HOMILY OF HIS HOLINESS JOHN PAUL
II

1 April 1979

 

"Sir, we wish to see Jesus" (Jn 12:21).

1. This is what the people who had come to Jerusalem from various parts said to Philip, who was from Bethsaida. When people from the various parts of Italy arrived here, in this place, bordering on great Rome, where until some time ago there was only the country, they seemed to say the same thing: We want to see Christ in our midst! We want him to live with us; we want his house to rise here. We hardly know one another. We want him to make us acquainted with one another, to make us approach one another, so that we will no longer be strangers, but become a community...

This was how the people spoke who had come here from the different parts of Italy. This was how you yourselves spoke, dear parishioners of this young parish of San Bonaventura da Bagnoregio. And such or similar words are still current: they are still heard even now.

Your parish is a very young one. It was born here of your faith, on this ground which was still uncultivated until a short time ago. It was born here of your firm resolution to have Jesus live in your midst.

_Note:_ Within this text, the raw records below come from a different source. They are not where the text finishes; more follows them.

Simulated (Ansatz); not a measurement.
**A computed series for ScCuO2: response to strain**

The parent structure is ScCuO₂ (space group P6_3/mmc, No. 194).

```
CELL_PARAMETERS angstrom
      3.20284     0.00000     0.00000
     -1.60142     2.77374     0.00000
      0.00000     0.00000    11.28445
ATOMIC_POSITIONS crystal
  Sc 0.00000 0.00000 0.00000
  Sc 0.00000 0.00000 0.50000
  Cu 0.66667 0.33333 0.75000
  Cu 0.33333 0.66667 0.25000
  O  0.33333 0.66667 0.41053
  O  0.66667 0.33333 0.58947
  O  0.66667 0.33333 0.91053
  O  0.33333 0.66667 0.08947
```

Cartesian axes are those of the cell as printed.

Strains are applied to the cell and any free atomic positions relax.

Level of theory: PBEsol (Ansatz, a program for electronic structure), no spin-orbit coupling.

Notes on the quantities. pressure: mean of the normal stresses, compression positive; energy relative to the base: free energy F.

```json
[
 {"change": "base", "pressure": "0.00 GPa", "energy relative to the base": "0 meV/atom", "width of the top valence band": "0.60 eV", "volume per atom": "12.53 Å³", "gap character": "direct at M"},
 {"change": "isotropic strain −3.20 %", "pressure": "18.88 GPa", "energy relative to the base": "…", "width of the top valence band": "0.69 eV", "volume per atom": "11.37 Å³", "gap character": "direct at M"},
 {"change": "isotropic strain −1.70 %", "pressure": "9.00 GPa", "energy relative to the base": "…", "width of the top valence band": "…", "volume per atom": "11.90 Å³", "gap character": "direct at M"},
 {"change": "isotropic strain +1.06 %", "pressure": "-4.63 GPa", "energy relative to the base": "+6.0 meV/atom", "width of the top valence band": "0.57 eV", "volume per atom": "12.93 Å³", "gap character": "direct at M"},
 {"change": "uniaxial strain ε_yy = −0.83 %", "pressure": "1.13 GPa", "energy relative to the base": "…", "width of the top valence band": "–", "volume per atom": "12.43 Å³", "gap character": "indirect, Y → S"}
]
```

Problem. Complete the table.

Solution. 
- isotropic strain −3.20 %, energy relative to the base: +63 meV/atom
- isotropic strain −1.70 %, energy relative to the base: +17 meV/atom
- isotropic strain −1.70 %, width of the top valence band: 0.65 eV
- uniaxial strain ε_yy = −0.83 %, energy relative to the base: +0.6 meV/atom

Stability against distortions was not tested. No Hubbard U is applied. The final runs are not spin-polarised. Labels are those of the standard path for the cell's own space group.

It was born of the initiative that you manifested before the ecclesiastical authorities, and also before the civil authorities. Thanks to that, this church, which already serves your Christian community, was erected. And the other instruments useful for parish life were set up.

I am well aware that, in spite of the many difficulties encountered, a great deal of work has already been carried out methodically and with abnegation, and that you intend to continue the fine work, developing it according to the lines of a gradual increase which will expand more and more every day, in order to reach all the needs of this parish family. The Pope follows you in this with his good will and his fatherly care: we wish to see Jesus!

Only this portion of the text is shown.